Terence Stamp is equal parts beautiful and creepy as the stalker who locks the object of his affection away in his cellar in the hopes that she will fall in love with him. Great stuff.
A BIG thank you to Richard for making me aware of this one! I loved it. I wasn't expecting much more than a slice of '60s horror exploitation, which I'd have been happy with, but this was much more substantial than that.
Interesting that it was made in 1965, the same year as
The Ipcress File. The few glimpses of '60s London we get here -- pretty, leafy Hampstead -- are a bit swingier than the rainy, overcast Whitehall of
Ipcress, but there is one scene set in Trafalgar Square. It's funny to think of Terence Stamp’s real-life flatmate at the time, Harry Palmer, shuffling papers just up the road while Stamp drives past with the original Maggie Gioberti in the boot of his car.
Like Karen Mackenzie, Samantha Eggar wakes to find herself locked in a cellar with a wardrobe full of clothes in her size -- only her captor isn't a shlub like Phil Harbert, but the Adonis-like Stamp. Casting him as a meek little weirdo seems very strange at first, but it kind of contributes to the off-kilter oddness of the whole film. And his performance is so brilliantly awkward and tortured that after a while you just buy it. (Oh and there's also a bathroom scene that is reminiscent of Krystle and Joel Abrigore's on DYNASTY, whilst being somehow both kinkier and more chaste.)

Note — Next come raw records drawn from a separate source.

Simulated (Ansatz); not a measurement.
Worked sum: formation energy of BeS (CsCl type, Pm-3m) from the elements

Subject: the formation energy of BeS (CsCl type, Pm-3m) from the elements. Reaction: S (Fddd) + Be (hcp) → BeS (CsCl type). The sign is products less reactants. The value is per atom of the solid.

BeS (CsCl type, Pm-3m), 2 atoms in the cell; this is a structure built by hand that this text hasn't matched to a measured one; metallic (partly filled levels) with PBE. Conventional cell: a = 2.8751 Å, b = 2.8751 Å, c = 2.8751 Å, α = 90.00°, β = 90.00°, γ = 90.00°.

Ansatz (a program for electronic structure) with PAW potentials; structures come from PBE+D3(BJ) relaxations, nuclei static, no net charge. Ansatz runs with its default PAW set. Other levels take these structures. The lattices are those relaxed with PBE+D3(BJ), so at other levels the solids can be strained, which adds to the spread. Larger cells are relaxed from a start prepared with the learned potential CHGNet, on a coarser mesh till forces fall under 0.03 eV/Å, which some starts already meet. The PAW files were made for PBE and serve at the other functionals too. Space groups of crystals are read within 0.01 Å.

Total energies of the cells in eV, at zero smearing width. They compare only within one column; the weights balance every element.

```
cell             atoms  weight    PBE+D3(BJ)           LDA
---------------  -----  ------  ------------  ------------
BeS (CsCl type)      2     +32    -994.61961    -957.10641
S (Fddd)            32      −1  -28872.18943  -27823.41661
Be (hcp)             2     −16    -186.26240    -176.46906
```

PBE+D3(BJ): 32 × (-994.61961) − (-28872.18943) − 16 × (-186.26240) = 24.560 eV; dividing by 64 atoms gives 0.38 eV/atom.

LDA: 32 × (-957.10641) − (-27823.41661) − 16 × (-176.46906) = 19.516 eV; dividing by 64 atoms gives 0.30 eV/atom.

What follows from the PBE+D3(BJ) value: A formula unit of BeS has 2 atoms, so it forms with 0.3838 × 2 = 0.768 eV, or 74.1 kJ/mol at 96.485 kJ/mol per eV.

Stamp's character is like an English working class Norman Bates, a sexually repressed man-child who surrounds himself with dead butterflies rather than stuffed birds. Like Janet Leigh in
Psycho, the target of his obsession is a liberated young "woman of today", whom he feels threatened by as well as attracted to. There's also an element of 1967's
Bonnie and Clyde to their dynamic: Warren Beatty's impotent Clyde to Faye Dunaway's more worldly Bonnie.
In part, Stamp seems to represent the confusion and resentment of those who felt excluded from the '60s social and sexual revolution. His angry rant about not being able to understand Picasso or
Catcher in the Rye is brilliant and weirdly moving.
And the print (or digital equivalent thereof) on Netflix is tip-top. The colours really pop!